So now that you’re closing in on hanging it up, do you have an idea of how you’ll pay yourself once you no longer have someone paying you? Retirement planning boils down to this: making sure you have enough income to meet your retirement goals once you’ve stopped working for income. That is, you need to create a stream of income from your pool of assets. But how?

Here are five strategies to consider:


At retirement, you take an initial withdrawal from your portfolio of a certain percentage and then adjust that withdrawal that same percentage each year for inflation. You can do this with any percentage, but the strategy started with 4% as the standard. For example, with a $500,000 portfolio, you would take $20,000 in year one (4% of $500,000), then in year two, you would adjust by 4% and take $20,600 and so on. Some researchers have shown that this  strategy could make your money last for 30 years.

Others argue 4% is too low and you could end up leaving most of your money behind, while still others have data to prove 4% is too high and you’ll run out of money altogether. If you go this route, resist the temptation to set it and forget it. It requires monitoring and adjusting as needed. Remember, everybody’s situation and objectives are unique.



The Financial Planning Association (FPA) defines the bucket strategy as setting up separate pools of investments with lowest-risk investments in the near-term segment, somewhat higher-risk investments in the next segment, and the riskiest portfolio (highest reward) in the longest-term segment. You then draw income from one segment at a time, using assets from the next bucket for income when the current bucket is depleted.

Sounds good, right? But spending isn’t equal across the short- to long-term (see “Go-Go, Slow-Go, No-Go”). And many planners recommend more than three buckets, while others pull from other buckets before the first one is empty. Like any strategy, it isn’t totally black and white. It takes constant monitoring and adjusting to match the dynamic nature of retirement.



The FPA defines flooring as classifying retirement expenses as essential or discretionary. Essential expenses are funded by annuity guarantees or low-risk investments. Discretionary expenses are funded by a mix of medium- and high-risk investments. By annuitizing a portion of the portfolio to pay for everyday expenses, you can lock yourself into fixed income.

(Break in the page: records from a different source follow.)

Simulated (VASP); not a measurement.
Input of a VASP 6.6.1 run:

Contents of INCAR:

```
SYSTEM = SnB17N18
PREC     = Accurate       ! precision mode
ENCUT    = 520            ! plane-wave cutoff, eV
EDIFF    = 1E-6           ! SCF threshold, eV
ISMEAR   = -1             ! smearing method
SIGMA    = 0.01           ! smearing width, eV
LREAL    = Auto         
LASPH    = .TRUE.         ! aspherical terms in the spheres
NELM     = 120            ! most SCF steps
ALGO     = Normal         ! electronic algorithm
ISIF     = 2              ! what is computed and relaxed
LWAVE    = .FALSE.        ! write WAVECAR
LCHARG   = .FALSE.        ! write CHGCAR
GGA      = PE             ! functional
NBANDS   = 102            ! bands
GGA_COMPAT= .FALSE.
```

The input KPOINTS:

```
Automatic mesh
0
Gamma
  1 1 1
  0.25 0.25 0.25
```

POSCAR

The good: you don't run the risk of running out of money at the end of retirement like the first two strategies. The bad: you run the risk of under spending and living at a reduced lifestyle. In addition, you could run short on liquidity if an unexpected expense calls for a large lump sum of funds.



While assessing strategies that "best balance the risk of outliving wealth against the cost of unnecessarily restricting consumption,” the Center for Retirement Research at Boston College concluded that the IRS's required minimum distribution rules may be a viable alternative. Under the RMD rules, assets must be distributed and included in taxable income on the April 1 after a person reaches age 70½. Using this worksheet, you can figure this year’s required withdrawal for your traditional IRA. Each year the divisor changes, as does the amount in your account based on investment performance. This is a simple, straightforward income strategy. But is it right for you?



An even more straightforward approach is leaving the principal in your accounts and using only the dividends on stocks or the interest on bonds or certificates of deposit to provide income in your retirement years. The trouble is, only a small percentage of people are able to afford to use the interest-only strategy to fully meet their income needs in retirement.

With the finish line in sight, it’s essential that you have a plan in place to help manage your retirement with confidence. The last thing you want to do is outlive your money – or, put an unnecessary burden on family members to care for you financially. Having a plan, being fluid with your budget, and leveraging resources at your disposal will go a long way in helping your golden years be golden.